Fourteen entries were shortlisted – many of which will be shown on the big screen in Hyde Park at the March for the Alternative.”
This is the winner:
I hope you will join me in agreeing that it is absolutely terrible.
What, exactly, is the video’s message? That ordinary people are in the position of pre-pubescent infants? If so, that’s hardly a very flattering portrayal. Indeed why exactly is this a father-daughter relationship at all? Are the makers of the video implying that our rulers and masters stand in relation to us as controlling parents – more precisely, exploitative and abusive parents? Come to think of it, who is the father figure supposed to represent, exactly? A banker? The Government? If these are metaphors, they are mixed indeed.
And if that weren’t all bad enough, there’s the bombshell closing slogan: “Don’t burden your kids with a lifetime of debt – Oppose the cuts”.
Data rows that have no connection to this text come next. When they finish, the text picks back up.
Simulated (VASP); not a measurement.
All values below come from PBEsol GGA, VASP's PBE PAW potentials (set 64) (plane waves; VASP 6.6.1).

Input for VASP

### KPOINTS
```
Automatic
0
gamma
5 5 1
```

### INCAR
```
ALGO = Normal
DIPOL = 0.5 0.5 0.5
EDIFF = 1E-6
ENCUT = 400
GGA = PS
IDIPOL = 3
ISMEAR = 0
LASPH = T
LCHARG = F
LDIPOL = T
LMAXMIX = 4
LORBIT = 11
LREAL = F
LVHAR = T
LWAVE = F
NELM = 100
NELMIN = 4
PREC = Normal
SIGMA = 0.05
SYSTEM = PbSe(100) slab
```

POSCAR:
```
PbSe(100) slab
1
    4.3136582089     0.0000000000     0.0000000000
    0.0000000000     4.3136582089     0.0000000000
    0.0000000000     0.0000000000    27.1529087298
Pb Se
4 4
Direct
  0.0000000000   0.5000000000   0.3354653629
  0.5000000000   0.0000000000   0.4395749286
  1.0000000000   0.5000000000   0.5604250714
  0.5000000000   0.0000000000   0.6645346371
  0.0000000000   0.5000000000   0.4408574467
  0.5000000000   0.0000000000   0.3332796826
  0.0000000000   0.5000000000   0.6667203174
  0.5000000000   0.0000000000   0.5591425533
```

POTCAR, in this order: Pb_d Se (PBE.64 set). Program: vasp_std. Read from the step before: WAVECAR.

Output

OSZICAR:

I had to think for a good few minutes to figure out exactly what this was supposed to mean . For it appeared to make no sense at all. But I now think the reasoning is supposed to be as follows: if we force the next generation to bear the brunt of austerity measures now, that is effectively saddling our children with the effects of debt, manifested through the cuts, and that’s not fair, so we must oppose the cuts, so as to prevent the effects of the debt, as experienced via the impact of cuts.
Which is not exactly snappy. But what is worse, the Coalition response is likely to be far more effective, to wit: we quite agree that we must not burden out children with a lifetime of debt! Indeed that’s precisely why we are making these cuts – to bring down the debt!
On every level this video is a disaster. Yet apparently it will be screened at the end of Saturday’s major anti-cuts march in London. Which very much presses the outstanding question: how is it that such a bad video could not only be dreamed up and filmed, but then selected by the TUC as their prize-winner and flagship piece of propaganda?
It would be nice to explain this away as merely the work of “iPhone-wielding wonks“. That it is merely the product of the mental narrowness exhibited by those who spend a lot of time in Westminster, but very little time meeting real people and their real political concerns.
Yet I strongly suspect there’s a deeper pathology at work here. Namely, that many on the left are frankly uninterested in clarity, accuracy or political efficacy. What they are interested in is lumping all their preoccupations together in one ungainly amalgamation of thinly veiled incoherence, and then shoving it down the throats of passers-by whilst expecting them to happily agree and acquiesce.
So, for example, it doesn’t matter whether the father figure is supposed to represent a greedy banker or the Government. Because in the minds of rather a lot of over-enthusiastic and naive leftists, there’s basically no difference between the two anyway. Similarly, it doesn’t matter if depicting ordinary working people as exploited children is offensive to ordinary people and thus strategically stupid. Because what takes priority is not strategy, but coming up with a (supposedly) funny dig at the powers that be (whoever they might be), regardless of whether it alienates the constituency that needs to be convinced.
In short, the point of the video appears not to be the promotion of a well-thought-out political strategy to fight the cuts. Its point appears to be an enthusiastic thumping of the political drum with unreflective self-assured and self-righteous pride. The pathology runs deep: so deep that people involved in political activism can not only come up with it, but that the TUC can in turn endorse a video which shrieks of an incoherence likely to cash out in practical political suicide.
Welcome to politics on the left. Abandon all hope, ye who enter.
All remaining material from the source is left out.